‘World, Inc.’ is a critical design interactive game. The game allows participants to speculate on a future in which multi-national corporations have become so powerful that they have outgrown nation-states and taken control over them.
The project was inspired by repeated headlines in the news about the growing strength of corporation and their interaction with state-based economies. These encouraged me to think about the ways in which the world could change if corporations would decide to take their company to the next level and acquire countries.
In the game the player enters a world in which they are completely controlled by a corporation country and its algorithms. The game opens when the player is fired from their job at Facebook, and now needs to not only find a new job, but also a new citizenship. The player’s main task is to do so while dealing with the complexities of a world that has business as a top priority, and is completely governed by AI algorithms, code, and computation.
For example, the player needs to use an app called HireBox, that relies on algorithms and data collection to determine the player’s qualification for job openings available across the world.
As the game develops, the player is also gradually exposed to an underground activist organization, “The 404s”. The group finds new ways to contact citizens by hacking into popular systems and holding secret meetings in specific locations. The 404s subsequently attempts to recruit the player, who can choose to what extent they get involved in the activism of this future world. This additional layer of an underground organization allows the player to decide between following social norms and going against the regime for a better future, which also determines how the story will unfold for them.

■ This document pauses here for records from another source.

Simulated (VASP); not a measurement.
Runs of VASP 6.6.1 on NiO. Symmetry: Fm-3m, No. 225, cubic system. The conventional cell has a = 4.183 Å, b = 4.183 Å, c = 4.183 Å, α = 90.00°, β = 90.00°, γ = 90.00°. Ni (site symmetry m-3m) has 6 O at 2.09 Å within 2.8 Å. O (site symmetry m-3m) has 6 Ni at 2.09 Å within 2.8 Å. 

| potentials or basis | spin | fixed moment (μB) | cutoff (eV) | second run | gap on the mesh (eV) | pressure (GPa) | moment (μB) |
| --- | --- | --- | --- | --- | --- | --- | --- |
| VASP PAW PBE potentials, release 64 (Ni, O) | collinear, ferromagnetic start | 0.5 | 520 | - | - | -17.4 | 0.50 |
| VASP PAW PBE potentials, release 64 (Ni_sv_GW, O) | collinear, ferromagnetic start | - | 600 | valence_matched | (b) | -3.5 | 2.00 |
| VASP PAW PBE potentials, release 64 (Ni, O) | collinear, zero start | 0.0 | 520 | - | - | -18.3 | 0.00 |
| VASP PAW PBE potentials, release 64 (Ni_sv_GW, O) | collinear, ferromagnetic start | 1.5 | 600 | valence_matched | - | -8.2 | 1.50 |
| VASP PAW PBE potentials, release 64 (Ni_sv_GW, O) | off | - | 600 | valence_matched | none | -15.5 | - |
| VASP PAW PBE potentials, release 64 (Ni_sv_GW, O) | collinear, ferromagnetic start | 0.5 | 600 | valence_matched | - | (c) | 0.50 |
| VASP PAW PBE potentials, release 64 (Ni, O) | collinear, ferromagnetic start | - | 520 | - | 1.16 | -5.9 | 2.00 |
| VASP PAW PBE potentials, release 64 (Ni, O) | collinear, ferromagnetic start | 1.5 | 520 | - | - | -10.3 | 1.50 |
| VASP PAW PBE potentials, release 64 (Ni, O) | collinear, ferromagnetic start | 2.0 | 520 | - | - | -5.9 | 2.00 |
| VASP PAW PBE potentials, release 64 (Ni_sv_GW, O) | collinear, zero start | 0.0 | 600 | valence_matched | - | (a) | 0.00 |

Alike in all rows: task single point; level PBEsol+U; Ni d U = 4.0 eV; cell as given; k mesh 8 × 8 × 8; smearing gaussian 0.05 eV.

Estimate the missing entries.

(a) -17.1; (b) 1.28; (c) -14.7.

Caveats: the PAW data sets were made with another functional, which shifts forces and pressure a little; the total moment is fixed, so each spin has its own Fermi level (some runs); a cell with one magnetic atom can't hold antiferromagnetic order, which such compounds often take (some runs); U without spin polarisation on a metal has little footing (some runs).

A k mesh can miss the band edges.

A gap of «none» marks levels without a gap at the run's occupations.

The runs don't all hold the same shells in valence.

The game is played mostly outside the boundaries of the dedicated smartphone app. It makes use of the player’s data streams, such as email, messaging, and location services to do so. The game is always transitioning from platform to platform, requiring players to reply to emails, wait to get a phone calls, and even go to a particular location in their hometown. This game design is intended to give players a sense that they are constantly being tracked and controlled by using multiple media channels.
Furthermore, by using media that is used on a daily basis, the game interleaves with ‘real life’ and invites the player to reflect on the similarities and differences between their life and the game world.